Guest More than 1 year ago
The album notes for this CD convey that the members of Chicago were feeling tired- from touring and all- when VIII was recorded. And it shows. This album clearly finds Chicago at some sort of crossroads, deciding what its future sound should be. The tracks are all over the place- from the wimpy and maudlin "Never been in love before" to the hardline sound of "Hideaway" to the Beatlesque "Long time no see". Even with songs there is inconsistency- such as that within "Brand New Love Affair". Since Chicago is so scattered, it is unable to devote much thought to any of their efforts. Only "Anyway you want" and possibly "Old Days" show any real depth. The bonus tracks, however, reveal Chicago as the experimental artists that they were with Chicago Transit Authority and Chicago II. That being said, however, Chicago VIII really is the last album by the band which could still be considered listenable by its ealiest fans.

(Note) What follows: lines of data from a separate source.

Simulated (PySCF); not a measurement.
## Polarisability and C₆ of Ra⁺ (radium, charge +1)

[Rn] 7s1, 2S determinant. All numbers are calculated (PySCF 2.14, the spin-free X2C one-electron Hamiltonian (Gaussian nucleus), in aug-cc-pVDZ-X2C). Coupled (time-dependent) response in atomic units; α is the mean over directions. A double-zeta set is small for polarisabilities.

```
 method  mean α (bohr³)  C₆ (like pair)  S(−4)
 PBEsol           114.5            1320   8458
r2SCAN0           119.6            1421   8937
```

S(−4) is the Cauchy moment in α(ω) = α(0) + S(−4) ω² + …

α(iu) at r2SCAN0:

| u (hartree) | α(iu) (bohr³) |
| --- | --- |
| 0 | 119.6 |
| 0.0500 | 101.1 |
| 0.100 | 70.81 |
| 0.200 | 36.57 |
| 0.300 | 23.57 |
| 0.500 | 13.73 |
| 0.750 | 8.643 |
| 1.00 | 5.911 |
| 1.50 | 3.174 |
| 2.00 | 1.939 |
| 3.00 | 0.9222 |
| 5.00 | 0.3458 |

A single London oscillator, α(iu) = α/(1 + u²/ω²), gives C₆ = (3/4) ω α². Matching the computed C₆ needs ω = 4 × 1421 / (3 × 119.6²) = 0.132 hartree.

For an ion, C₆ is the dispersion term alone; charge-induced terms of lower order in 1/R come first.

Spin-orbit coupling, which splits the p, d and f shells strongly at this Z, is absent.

Guest More than 1 year ago
I don't agree at all with the other review . This album is very good ,different from the previous albums but if you are open minded and dont want a clone of "Chicago VII" ,just enjoy the good music the group delivers . And if you like Hard-rock you will be glad to hear "Hideaway" . If you dont got this one ,buy it !!
Joanne60 More than 1 year ago
Very good upbeat songs on this CD. WOuld reccommend this to family and friends.